Winter Yarn Wreath (with little owl friend)
I love outside Christmas decorations. We actually start our outdoor decorating in October for Halloween, use our non-carved pumpkins & add some scarecrows for Thanksgiving, then take down all the autumn and put up pretty lights and a wreath. (If it was up to me, I’d leave our Christmas lights up year-round, but Rob thinks it might make the neighbors think that we’re just too lazy to take them down…) After taking down the wreath this year, I wanted to make something to put in its place. I decided it was time to make a yarn wreath for myself. (You can also check out my earlier foray into yarn wreaths.)
This time I started out with a much larger straw wreath. I’ve read some tutorials that recommend leaving the plastic on (the straw makes a mess when you take off the plastic), but I just don’t like the idea of having plastic under everything. Instead, I take the plastic off the straw wreath while it’s in a large plastic bag. I also wrap the straw wreath with 2″ strips of old sheets (it took about 4 strips for this one) while it is still in the plastic bag. That way you have a contained mess and no plastic on your wreath.
After wrapping the fabric strips all the way round your wreath, start with the yarn. For the winter wreath, I chose 3 different textures of leftover white yarn from my stash. I also picked 3 accent yarns in colors I love – turquoise, magenta, and a mohair yarn that had lots of colors and metallics in it. I like to tie a knot it one end, put a stick pin securely through the knot, and then wrap. When I get to the end, I tie another knot and use another stick pin. The key is to make sure all the stick pins are on the back side. Also, if you plan ahead, you can use the same stick pin to secure the end of the previous yarn and the beginning of the next yarn. I don’t think there’s any wrong way to use the yarns. Just wrap them until you like what you see!

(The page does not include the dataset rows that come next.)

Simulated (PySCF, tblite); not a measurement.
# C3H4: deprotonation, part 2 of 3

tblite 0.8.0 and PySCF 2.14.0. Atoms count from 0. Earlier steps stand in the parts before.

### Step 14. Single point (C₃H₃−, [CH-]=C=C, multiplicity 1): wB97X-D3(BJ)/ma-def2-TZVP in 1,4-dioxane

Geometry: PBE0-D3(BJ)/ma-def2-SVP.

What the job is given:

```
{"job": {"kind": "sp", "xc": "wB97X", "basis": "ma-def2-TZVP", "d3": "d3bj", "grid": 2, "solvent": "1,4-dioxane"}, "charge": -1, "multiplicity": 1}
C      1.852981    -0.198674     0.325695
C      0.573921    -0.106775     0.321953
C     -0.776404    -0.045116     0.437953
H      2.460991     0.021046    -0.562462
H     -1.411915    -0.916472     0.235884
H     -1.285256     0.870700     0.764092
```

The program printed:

For this wreath, I added a few yarn-wrapped branches from a dogwood tree that we lost in a tropical storm this fall. The branches remind me of the leafless branches of winter. My method for wrapping them was very similar. I tied a knot at one end around the branch and then wrapped; when I got to the end I tied another knot. I then used hot glue to secure a tiny tail on the back side of the branch to give the end knots some stability. I also used hot glue to attached the branches to the front of the wreath.
The next to last step was to add a little owl I picked up at the craft store in the fall. The branches made the perfect perch for the cute little guy. I used the ribbon remnant that I picked up on a November thrift store run to hang the wreath. Now, our house has some winter adornment AND a little friend to welcome our visitors!